Keywords

1 Introduction

Threat of malicious code or malware is increasing at high rate due to growth of Internet and open-source platform like android. Currently, scope of malware is not only restricted to machines (desktop or laptops or mobile phones) but its existence can also be seen in IoT and cloud. The growth of IoT devices and cloud architecture had given big platform to malware detector to proceed for security breach and get personal information without the knowledge of host [1]. Millions of apps are available on Google Play Store and with millions of download count of thousands of apps which shows the popularity of android platform all over the world. In comparison to iOS platform, android platform also allows the users to download apps from unsecured or unverified links which increases the chance of attack on user device. Huge amount of android devices allows the attackers to target this platform, and 97% of attackers has the target field, i.e., android [3]. Each type of attacking malicious code had 50 different variants that make it more difficult to be identified by malware detection community [4]. Different approaches for static and dynamic analyses are used by researched to address security concerns. Malware detection is never ending process; it is a never ending chase between malware detector and malware creator [5]. Malicious code is not an emerging or new trend; it is from ages, since the start of computer machine. Large number of malware gets introduced in one or other fields which increase the demand to detect malware in all the areas that are attacked by malware. There exists large number of attacks which affects the host machine or data or security settings in one or the other way. Table 1 discusses some of the attacks and their types.

1.1 Malware Detection Approach

Anomaly-based malware detection: It is used to detect malicious activity both in network and computer. It is a process to detect malicious activity by comparing description of code. The classification of malicious code in anomaly-based detection is as per heuristic or rules based rather than signature or pattern. Major disadvantage of this technique is that little deviation from normal traffic or pattern gives alarm to security administrator to check and validate accordingly.

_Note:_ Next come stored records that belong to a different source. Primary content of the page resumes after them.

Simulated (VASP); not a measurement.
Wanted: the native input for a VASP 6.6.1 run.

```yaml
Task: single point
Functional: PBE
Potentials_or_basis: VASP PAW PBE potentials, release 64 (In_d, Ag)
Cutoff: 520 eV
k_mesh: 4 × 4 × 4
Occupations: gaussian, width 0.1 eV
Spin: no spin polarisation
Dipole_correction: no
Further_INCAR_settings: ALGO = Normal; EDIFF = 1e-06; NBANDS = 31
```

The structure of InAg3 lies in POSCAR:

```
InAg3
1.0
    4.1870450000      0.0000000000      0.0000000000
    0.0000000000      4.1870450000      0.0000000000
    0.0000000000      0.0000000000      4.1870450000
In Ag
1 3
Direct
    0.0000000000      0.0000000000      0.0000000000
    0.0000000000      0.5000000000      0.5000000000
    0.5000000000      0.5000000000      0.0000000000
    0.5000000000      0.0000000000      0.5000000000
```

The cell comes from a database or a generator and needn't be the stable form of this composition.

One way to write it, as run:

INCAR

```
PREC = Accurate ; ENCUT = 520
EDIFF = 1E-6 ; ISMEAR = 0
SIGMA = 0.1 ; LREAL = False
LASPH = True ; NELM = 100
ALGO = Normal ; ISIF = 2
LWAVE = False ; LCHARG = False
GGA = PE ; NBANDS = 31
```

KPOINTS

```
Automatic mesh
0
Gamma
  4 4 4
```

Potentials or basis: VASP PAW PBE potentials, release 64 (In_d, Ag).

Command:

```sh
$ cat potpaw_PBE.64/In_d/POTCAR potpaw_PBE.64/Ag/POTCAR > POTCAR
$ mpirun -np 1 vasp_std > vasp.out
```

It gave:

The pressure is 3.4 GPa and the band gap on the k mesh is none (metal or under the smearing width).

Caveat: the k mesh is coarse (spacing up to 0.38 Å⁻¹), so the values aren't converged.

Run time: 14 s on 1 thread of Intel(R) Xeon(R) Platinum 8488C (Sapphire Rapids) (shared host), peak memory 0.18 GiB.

Signature-based malware detection: Database of known malwares is updated by malware detector, whenever new malicious code is identified. The signature of malicious code is added in this database to refer for malware detection. The new identifier is established for known threats to be identified in future. Signature-based technique has two major disadvantages: firstly, malware detection product/tool need to look into big database to identify attack; secondly, newly developed malware can’t be detect by this approach [7].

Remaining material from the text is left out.